A Brave New World Of Retail

This article presents a detailed discussion of one company’s why and how, and how that plays out in real life.

WHY AND HOW

vogue.com/article/everlane-new-world-of-retail

At the Everlane headquarters in San Francisco’s Mission District, in a former laundry facility, the offices are white and bright, with sunlight filtering through the sawtooth skylight onto the open-plan desks. A dry-erase board stands next to the kombucha keg, covered in jagged, teenage-boy handwriting: “The ethical choice is the right one;” “Great design improves people’s lives;” “Smart risks are worth taking.” The notes are left over from the weekly all-hands meeting, explains founder Michael Preysman. Like the ideas, the handwriting is his.

Tall, with a dense, furry beard, Preysman wears head-to-toe Everlane. The son of Russian computer scientists, Preysman grew up in Silicon Valley and attended the same high school as Steve Jobs and Steve Wozniak. “You’re surrounded by this idea that anything’s possible, and that had a big imprint on my life,” he says.

“It really started with ‘Whoa, that $8 T-shirt sells for $60. That’s stupid,’ ” he explains. The idea of “radical transparency” came in when Preysman considered how to convince consumers that his $16 T-shirt was of the same quality as the $60 one. He decided to tell them everything: how much the crewneck cost to make ($8), where it was made (Mola Inc. in Los Angeles), and how much the markup was (100 percent).

By lifting retail’s Oz-like curtain, the brand appealed to a generation accustomed to 24/7 oversharing—why not observe every step of a T-shirt’s journey from thread to doorstep? Call it fashion’s version of farm-to-table.

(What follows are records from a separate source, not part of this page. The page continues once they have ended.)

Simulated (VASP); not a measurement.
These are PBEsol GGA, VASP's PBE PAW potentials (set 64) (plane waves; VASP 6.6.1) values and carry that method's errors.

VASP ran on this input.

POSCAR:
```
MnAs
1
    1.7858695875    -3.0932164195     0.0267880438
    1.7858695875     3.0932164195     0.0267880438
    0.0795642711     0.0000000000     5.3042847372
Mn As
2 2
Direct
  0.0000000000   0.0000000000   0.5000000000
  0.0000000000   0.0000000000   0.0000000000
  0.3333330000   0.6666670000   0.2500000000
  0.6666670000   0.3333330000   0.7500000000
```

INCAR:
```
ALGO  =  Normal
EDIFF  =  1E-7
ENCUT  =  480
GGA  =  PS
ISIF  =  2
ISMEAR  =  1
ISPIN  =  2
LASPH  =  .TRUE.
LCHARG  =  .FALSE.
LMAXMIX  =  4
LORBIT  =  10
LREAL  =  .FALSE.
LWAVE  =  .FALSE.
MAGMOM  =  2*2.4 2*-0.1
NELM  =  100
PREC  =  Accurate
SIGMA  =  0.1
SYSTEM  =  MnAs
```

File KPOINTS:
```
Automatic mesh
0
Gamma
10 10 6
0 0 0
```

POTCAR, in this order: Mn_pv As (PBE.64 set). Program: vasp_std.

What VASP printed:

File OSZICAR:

Since launching in 2011 with two styles of cotton T-shirt, the company has doubled sales annually for the past four years, has expanded to everything from outerwear and underwear to Chelsea boots and twill weekenders, and reached two million customers in 2019.

For their denim line, Preysman scoured factories the world over before finding one that satisfied his ethical and environmental standards. Saitex, in Bien Hoa, Vietnam, is LEED-certified and recycles 98 percent of its water. All of Everlane’s other factory partners, from Italy to China, meet these standards, helping the company further position itself as the anti–fast fashion option for affordable basics.

It is constantly seeking to improve its offerings and reduce its footprint in increasingly ambitious ways. After almost three years of research and testing, Everlane has created an entire line of outerwear produced from recycled plastic water bottles, called ReNew, and has vowed to eliminate all use of virgin plastic by 2021. They expect to recycle 100 million water bottles in the next five years. While many companies have offered one-off products featuring recycled plastic, Everlane’s aim is to be able to tell customers, “You actually don’t have an alternative,” says Preysman; by default, all their products will incorporate this urgent environmentalism. “I don’t know of any single company that has done that in this short order.”

“The currency of leadership is transparency.”